CARE-AI Seminar Series: Building More Controllable Text-to-Image Generation
Date and Time
Location
Reynolds Building,1101
Details
Abstract: Recently, text-to-image generation models have gained tremendous popularity due to their capabilities to produce accurate, diverse and even creative images from text prompts. However, text prompts are highly ambiguous in terms of conveying visual control. For example, if we want to generate an image with "my own backpack" or generate an image with "my backyard" as the background. These control signals cannot be well represented as text. Therefore, we need diverse types of control signals to complement the text-to-image generation process. Specifically, we work on two novel tasks: (1) subject-driven image generation, where the model needs to generate images containing a given subject (like a specific dog, backpack, etc.). (2) subject-driven image editing, where the model needs to swap or add a given subject into a given scene. We first propose new benchmarks and then propose new training algorithms to address these two new tasks.
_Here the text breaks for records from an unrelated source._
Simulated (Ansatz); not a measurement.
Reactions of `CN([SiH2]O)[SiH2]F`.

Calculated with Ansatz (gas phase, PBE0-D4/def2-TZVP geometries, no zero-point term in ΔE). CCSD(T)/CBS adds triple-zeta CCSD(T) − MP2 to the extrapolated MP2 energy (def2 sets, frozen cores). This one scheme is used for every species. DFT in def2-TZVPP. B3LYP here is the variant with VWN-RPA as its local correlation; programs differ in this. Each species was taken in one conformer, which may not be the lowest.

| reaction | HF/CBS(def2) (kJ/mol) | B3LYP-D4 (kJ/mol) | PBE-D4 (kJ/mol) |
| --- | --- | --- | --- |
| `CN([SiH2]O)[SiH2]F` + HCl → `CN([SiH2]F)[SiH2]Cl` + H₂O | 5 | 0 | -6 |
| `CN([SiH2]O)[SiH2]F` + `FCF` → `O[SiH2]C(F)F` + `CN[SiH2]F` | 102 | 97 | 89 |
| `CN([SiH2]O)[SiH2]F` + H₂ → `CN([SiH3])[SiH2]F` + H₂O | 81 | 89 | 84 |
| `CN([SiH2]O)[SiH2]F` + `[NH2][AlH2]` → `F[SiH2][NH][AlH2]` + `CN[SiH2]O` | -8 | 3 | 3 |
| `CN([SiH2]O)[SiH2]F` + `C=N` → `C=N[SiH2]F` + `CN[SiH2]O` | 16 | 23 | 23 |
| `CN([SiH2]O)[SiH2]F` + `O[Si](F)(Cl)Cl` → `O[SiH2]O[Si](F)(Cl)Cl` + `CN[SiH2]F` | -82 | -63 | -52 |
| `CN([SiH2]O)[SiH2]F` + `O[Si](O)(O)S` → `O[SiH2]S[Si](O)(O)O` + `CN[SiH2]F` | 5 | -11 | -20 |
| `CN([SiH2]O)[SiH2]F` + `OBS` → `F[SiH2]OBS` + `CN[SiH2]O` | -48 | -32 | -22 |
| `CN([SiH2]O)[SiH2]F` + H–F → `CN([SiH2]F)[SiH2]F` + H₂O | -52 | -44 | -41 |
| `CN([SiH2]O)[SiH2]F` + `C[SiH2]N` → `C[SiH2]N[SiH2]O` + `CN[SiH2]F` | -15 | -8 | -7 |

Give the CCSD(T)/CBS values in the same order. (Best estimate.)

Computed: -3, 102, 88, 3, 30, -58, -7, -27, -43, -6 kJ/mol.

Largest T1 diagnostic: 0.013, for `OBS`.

Bio: Wenhu Chen is currently an assistant professor in the David R. Cheriton School of Computer Science at the University of Waterloo, a faculty member at the Vector Institute, a CIFAR AI chair and a part-time researcher at Google DeepMind. He obtained his PhD from the computing science department of the University of California, Santa Barbara, in 2021, and he spent a wonderful postdoctoral year at Google Research. His main research interests include natural language processing, large language models, vision-language interaction, and image generation.